In Charlene’s situation, local members of the Church taught her financial management skills, including budgeting and savings. Because she’s diabetic, members assisted Charlene with menu planning, shopping and other areas involved in managing her illness. When times were really challenging in her life, the Church provided both financial and food assistance to help Charlene bridge the gaps in her personal income. “The Church has become the family I’ve never had; they’ve taught me things I’d never learned,” Charlene explained.
Mormons are counseled, as a part of Church practice, to develop such independence and self-reliance.
“We teach self-reliance as a principle of life, that we ought to provide for ourselves and take care of our own needs,” suggested late Church leader Gordon B. Hinckley. “And so we encourage our people to have something, to plan ahead, keep a little food on hand, to establish a savings account, if possible, against a rainy day. Catastrophes come to people sometimes when least expected: unemployment, sickness, and things of this kind. The individual, as we teach, ought to do for himself all that he can do for himself.”
Another aspect of these teachings is the need to stock basic foodstuffs in case of any type of emergency. The Church operates over a hundred regionally located storehouses and home storage centers to help members gather their food storage. Other plants process specific food items, such as the peanut butter plant in Houston, Texas.
In addition, many Mormons grow and can some of their own food supplies. Paula Henderson of Raleigh, North Carolina, cultivates an urban garden of about 625 square feet in her yard. From the harvest of fruits and vegetables her garden produces, Paula makes pesto and pickles, cans or dries tomatoes and roasts peppers. “Last fall, after the freeze,” Henderson explained, “I gathered all the green tomatoes, put them in the garage and used them as they ripened all winter. I didn’t buy any tomatoes until March.”

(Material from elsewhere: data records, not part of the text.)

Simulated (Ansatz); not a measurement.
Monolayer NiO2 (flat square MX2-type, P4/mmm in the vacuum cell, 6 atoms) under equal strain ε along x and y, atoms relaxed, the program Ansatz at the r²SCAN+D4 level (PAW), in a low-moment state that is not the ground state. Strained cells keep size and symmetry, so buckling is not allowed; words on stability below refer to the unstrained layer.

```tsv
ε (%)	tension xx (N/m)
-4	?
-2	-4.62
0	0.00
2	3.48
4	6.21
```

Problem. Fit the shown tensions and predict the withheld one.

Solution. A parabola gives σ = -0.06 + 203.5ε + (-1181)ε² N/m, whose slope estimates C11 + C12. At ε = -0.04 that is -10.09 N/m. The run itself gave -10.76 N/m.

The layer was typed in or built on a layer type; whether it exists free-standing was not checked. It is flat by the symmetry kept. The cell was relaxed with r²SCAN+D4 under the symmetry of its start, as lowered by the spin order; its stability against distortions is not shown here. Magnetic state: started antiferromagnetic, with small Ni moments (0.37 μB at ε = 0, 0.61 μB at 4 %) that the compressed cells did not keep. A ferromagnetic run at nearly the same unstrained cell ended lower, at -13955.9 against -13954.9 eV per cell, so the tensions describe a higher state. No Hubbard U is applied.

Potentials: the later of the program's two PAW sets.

Paula’s experience illustrates one of the practical concepts of the welfare plan: utilize all available resources many ways, adopting a lifestyle of economy or provident living.
The concepts of provident living and caring for the less fortunate have been primary objectives of the Church from the very beginning. Based on the Christian principles taught in the scriptures, Church founder Joseph Smith reached out to immigrants, widows and orphans, providing them with sustenance in their stretched circumstances. Brigham Young, another early Church leader, established a Perpetual Emigration Fund to assist newly converted Mormons in their travels to the Utah territory. The fund, repaid to the Church when the recipients were financially able, circulated to help other traveling families.
Such hand-to-hand concern for others continued during the settling of the frontier lands, but gained additional attention during the Great Depression years of the 1930s. Strained financial situations, unemployment and overall discouragement led Church leaders to implement a more formal application of the self-reliance concepts.
In 1936, then-Church President Heber J. Grant announced “that the gospel plan not only takes care of our spiritual needs, but our temporal needs as well. Our primary purpose is to set up a system … under which the curse of idleness will be done away with, the evils of the dole abolished, and independence, thrift and self-respect be once more established amongst our people. The aim of the Church is to help people help themselves.” A system of work projects and storehouses was then set up that bridged the unemployment gaps of the time and provided for the immediate needs of Church families.
Such a system endures today, a two-way system where one helps another in need and they both benefit. “If you build self-reliance in people,” noted Dennis Lifferth, managing director of the Church’s welfare program, “everybody grows; it is the essence of the welfare plan. Lives can be changed by personal interest and attention.”